As promised, final thoughts on the OP.
His argument might have held more water if the LSAT were the only factor in law school admissions, and more so if games were the only part of the LSAT, and more still if getting all the questions on the games were vital to getting a high enough score to get into law school. None of these are actually true. To wit:
You can get a 170 on the LSAT by getting about half the games wrong if you get everything else right. More realistically, if you're good at the other stuff, a 160-165 score is not terribly unlikely. And a 160-165 is certainly good enough for law schools in the lower end of Tier 1 or in Tier 2, especially if you have high grades, regardless of other factors.
Moreover, if you have a good "overcoming adversity" story, combined with decent grades, you can overcome a lower LSAT score and get into some GREAT schools. Yale accepts somebody in the 150's every year. By definition, a quarter of the people that law schools accept have LSAT scores below their 25th percentiles. Some of those people are reverse-splitters (low LSAT, high GPA) designed to drive up other numbers. But a lot of those people are people with good stories, like those that the OP described.

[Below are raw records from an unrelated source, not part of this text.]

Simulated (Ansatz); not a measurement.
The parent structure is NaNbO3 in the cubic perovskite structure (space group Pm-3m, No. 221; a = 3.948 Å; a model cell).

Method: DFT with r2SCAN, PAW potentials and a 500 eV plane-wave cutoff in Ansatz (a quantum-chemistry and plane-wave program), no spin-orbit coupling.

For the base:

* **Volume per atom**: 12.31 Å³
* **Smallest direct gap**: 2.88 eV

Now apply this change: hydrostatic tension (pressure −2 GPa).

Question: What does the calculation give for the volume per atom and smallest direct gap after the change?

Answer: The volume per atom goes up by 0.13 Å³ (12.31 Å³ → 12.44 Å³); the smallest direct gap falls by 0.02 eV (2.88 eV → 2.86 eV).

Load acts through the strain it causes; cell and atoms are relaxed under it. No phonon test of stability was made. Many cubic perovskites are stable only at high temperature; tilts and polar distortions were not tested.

Finally, you don't need to go to a prestigious law school to become a worthwhile lawyer. If you have very particular things that you want to do and are a hard worker and, yes, get a little bit lucky, you can get a good law-related job even if you come out of Tier 3 or, yes, even Tier 4. It's (much) harder to do, but if you play your cards right, you can do it, if you want it badly enough.
So there's hope for those widows and orphans yet. They might become compassionate
Public Interest Lawyers who help the general welfare of society despite the deck being stacked against them, despite those darned logic games.
And for the rest of the applicant pool, the 20-somethings who don't really know what they want to do with their lives, haven't taken the idea of going to law school very seriously, and (frankly) often aren't very hard-working, and it puts a serious roadblock in their way. Here's something that no one knows how to do. Show us you're serious by learning it, and we'll let you in. But you have to show us you're serious, first.
It
is true, however, that over-reliance on a single metric (even the LSAT) is pernicious, and USNWR rankings make it always a tempting proposition. Criticism of standardized tests has been heavy since at least the 1980's, and I'm proud to say that Princeton Review has been one of the leaders in this criticism (under John Katzman, anyway). However, in response to this heavy criticism of the SAT, etc., the tests have changed. The SAT today is a better test than it was 30 years ago. (Antonyms? Analogies? Quantitative comparisons? No calculator?) The LSAT and MCAT are much better tests than they were 30 years ago. While you can't ever rely on any single number to measure educational success or potential, it
is legitimate to include standardized tests as
part of your process.
The proper number to consider, in other words, is not how well the LSAT correlates with first year law school performance. The proper numbers to compare are correlations between GPA and first year law school performance vs. correlations between GPA + LSAT and first year law school performance. That is, does the LSAT together with GPA predict first year law school performance better than GPA alone does? If so, then the LSAT provides additional useful information that you can't get from GPA alone. And at that point, it's a useful test to have. Could it be better? Surely. But using a standardized test -- and one that you can and should study for -- as an admissions component (component only, not the sole criterion) for law school seems reasonable.